Latest post:

Rephrasing
July 17th, 2015
illustration

illustration (attribution, if any possible, is at the end of the article)

Rephrasing

   Expedient means mostly are about rephrasing teachings endlessly, in order to make them intelligible to beings in an endless variety of conditions and circumstances.

   When reading the attached quote, those who meditate might not easily agree that "it is easy to have calmness":  one quickly learns that the mind is restless and goes into many directions… The world's tendency doesn't appear to lean towards "calm", and the mind all too easily appropriates numberless stimuli  then gets carried away.
   According to the kalama sutta,  we shouldn't accept a quote based on the authority of the teacher: we might use it to reflect, to enquire, to question but not to blindly believe.
   This being said, it might  be easy to find calm in inactivity…  What is hard to find is inactivity itself, so maybe the quote is not so contradictory with the experience of meditation. 
   Inactivity… also known as 'extinguishing the fire', 'extinction', 'ceasing', 'cessation', etc! Does it ring a bell? The inactivity is not merely physical inactivity, it certainly covers the cessation of mental fabrications too.

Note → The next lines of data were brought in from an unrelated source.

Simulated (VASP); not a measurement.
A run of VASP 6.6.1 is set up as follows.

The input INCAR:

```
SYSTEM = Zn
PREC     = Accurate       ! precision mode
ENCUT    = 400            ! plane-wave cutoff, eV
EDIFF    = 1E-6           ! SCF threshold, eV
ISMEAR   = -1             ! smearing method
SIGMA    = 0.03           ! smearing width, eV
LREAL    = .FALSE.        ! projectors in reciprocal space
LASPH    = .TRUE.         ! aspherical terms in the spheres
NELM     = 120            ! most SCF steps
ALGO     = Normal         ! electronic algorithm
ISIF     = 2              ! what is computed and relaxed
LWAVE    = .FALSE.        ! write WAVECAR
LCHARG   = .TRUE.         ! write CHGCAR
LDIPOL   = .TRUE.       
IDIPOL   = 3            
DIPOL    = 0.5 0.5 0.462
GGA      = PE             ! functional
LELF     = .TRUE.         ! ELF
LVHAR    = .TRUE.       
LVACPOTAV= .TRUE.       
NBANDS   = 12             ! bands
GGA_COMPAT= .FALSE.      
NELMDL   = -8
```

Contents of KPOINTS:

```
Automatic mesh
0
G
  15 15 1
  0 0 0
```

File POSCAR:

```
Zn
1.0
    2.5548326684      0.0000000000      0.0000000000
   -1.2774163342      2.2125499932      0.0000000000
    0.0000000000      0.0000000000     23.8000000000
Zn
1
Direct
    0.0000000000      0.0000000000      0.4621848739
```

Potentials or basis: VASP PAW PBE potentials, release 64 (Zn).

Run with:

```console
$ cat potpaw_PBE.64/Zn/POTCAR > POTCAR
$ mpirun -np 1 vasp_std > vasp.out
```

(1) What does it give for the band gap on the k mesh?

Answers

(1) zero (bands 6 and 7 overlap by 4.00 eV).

   We could rewrite the quote to make it more 'classic' for students of Buddhism. For example,
"it is easy to have calmness in inactivity,
it is hard to have calmness in activity,
but calmness in activity is true calmness"
   might be rewritten as
it's easy to have peace in nirvāṇa,
it's hard to have peace in saṃsāra,
but peace in saṃsāra is true nirvāṇa.

   « Nirvāṇa is saṃsāra » is one of the key tenets of Zen… The tradition of Shunryu Suzuki isn't a major surprise then, is it? ;-)
   « Nirvāṇa is peace » is the fourth "mark of existence"  (notably in Tibetan traditions), a characteristic added to the classical three: dukkha  (unsatisfactoriness), anicca  (impermanence), anatta  (selflessness).

#Buddhism #Dharma #quote  
by Mindah-Lee Kumar:
"It is easy to have calmness in inactivity, it is hard to have calmness in activity, but calmness in activity is true calmness."